2

When I extract MFCCs from an audio the ouput is (13, 22). What does the number represent? Is it time frames ? I use librosa.

The code is use is:

mfccs = librosa.feature.mfcc(y=X, sr=sample_rate, n_mfcc=13, hop_length=256)
mfccs


print(mfccs.shape)

And the ouput is (13,22).

Hendrik
  • 5,085
  • 24
  • 56
ioan_bl
  • 35
  • 8

1 Answers1

5

Yes, it is time frames and mainly depends on how many samples you provide via y and what hop_length you choose.

Example

Say you have 10s of audio sampled at 44.1 kHz (CD quality). When you load it with librosa, it gets resampled to 22,050 Hz (that's the librosa default) and downmixed to one channel (mono). When you then run something like a STFT, melspectrogram, or MFCC, so-called feature frames are computed.

The question is, how many (feature) frames do you get for your 10s of audio?

The deciding parameter for this is the hop_length. For all the mentioned functions, librosa slides a window of a certain length (typically n_fft) over the 1d audio signal, i.e., it looks at one shorter segment (or frame) at a time, computes features for this segment and moves on to the next segment. These segments are usually overlapping. The distance between two such segments is hop_length and it is specified in number of samples. It may be identical to n_fft, but often times hop_length is half or even just a quarter of n_fft. It allows you to control the temporal resolution of your features (the spectral resolution is controlled by n_fft or n_mfcc, depending on what you are actually computing).

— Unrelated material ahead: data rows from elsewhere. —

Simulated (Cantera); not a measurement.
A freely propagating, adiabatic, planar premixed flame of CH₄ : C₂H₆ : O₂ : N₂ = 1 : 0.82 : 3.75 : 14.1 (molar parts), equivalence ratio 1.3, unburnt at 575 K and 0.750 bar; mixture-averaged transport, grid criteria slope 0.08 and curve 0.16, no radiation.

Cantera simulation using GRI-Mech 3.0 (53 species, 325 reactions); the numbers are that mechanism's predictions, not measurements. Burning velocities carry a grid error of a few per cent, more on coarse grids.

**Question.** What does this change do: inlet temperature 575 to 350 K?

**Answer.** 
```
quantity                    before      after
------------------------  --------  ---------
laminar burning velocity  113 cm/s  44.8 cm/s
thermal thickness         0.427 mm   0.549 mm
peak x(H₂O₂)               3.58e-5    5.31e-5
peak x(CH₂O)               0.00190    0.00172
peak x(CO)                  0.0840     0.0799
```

10s of audio at 44.1 kHz are 441000 samples. But remember, librosa by default resamples to 22050 Hz, so it's actually only 220500 samples. How many times can we move a segment of some length over these 220500 samples, if we move it by 256 samples in each step? The precise number depends on how long the segment is. But let's ignore that for a second and assume that when we hit the end, we simply zero-pad the input so that we can still compute frames for as long as there is at least some input. Then the computation becomes trivial:

number_of_samples / hop_length = number_of_frames

So for our examples, this would be:

220500 / 256 = 861.3

So we get about 861 frames.

Note that you can make this computation even easier by computing the so-called frame_rate. That's frames per second in Hz. It's:

frame_rate = sample_rate / hop_length = 86.13

To get the number of frames for your input simply multiple frame_rate with the length of your audio and you're set (ignoring padding).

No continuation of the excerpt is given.